Neither did the Operating Agreement involve an assignment or transfer of rights and obligations under a mineral agreement as contemplated by Section 30 of RA No. 7942.4
To begin with, it is unclear if Olympic had a subsisting grant from the government over the subject mining areas at the time the Operating Agreement was executed. What is apparent from the pleadings is that Olympic was previously granted mining lease contracts over the mining areas and that Olympic was also the applicant for an MPSA for the same mining areas.

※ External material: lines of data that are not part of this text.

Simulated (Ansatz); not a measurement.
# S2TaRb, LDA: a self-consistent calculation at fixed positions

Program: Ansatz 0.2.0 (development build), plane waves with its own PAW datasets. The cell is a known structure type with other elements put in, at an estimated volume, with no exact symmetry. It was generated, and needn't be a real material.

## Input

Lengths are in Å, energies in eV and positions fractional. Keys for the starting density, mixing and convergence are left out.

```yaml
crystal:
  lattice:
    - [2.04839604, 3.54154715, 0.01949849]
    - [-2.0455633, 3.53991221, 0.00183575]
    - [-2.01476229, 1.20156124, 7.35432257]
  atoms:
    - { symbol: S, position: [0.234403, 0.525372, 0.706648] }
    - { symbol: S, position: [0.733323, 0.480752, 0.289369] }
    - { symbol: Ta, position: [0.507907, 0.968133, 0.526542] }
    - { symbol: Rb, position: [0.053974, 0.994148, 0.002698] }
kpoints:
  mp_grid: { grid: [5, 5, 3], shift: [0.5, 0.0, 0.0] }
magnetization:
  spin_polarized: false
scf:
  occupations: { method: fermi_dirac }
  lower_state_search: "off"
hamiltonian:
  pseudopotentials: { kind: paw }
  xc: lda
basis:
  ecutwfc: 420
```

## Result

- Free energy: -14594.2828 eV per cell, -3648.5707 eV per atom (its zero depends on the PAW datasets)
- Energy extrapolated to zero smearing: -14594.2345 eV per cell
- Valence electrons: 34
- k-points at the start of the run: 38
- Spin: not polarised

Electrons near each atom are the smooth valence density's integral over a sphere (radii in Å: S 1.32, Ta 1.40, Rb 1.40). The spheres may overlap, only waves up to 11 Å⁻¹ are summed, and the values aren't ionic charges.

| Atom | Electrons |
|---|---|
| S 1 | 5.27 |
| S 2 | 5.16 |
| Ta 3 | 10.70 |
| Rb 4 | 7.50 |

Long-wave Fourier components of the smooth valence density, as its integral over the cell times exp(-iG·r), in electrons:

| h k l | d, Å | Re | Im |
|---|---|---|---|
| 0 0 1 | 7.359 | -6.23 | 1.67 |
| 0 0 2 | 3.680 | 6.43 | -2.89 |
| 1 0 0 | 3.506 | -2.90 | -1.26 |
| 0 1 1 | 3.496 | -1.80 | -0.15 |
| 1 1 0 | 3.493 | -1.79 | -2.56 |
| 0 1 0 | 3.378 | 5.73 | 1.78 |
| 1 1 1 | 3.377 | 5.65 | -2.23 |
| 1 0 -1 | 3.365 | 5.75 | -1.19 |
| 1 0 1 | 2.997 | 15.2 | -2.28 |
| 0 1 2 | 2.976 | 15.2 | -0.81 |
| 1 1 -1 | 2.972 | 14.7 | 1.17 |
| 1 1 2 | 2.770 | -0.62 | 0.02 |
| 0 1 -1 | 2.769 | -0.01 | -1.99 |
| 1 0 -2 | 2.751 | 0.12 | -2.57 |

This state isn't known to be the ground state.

In any event, whatever rights and obligations Olympic had as the previous grantee of mining concessions or as the recognized applicant for an MPSA over the said mining areas, none of those mining rights and obligations were transferred or assigned to Platinum. Under the Operating Agreement, Olympic was simply allowing Platinum to undertake mining activities on Olympic’s mining claims or to operate Olympic’s mines on the former’s behalf. Their relationship under the Operating Agreement is akin to the concept of agency under civil law. Olympic allowed Platinum to do acts within the mining areas that Olympic itself could lawfully do but only for and on Olympic’s behalf. In fact, Olympic and Citinickel referred to Platinum as an "agent" in their petition before the POA.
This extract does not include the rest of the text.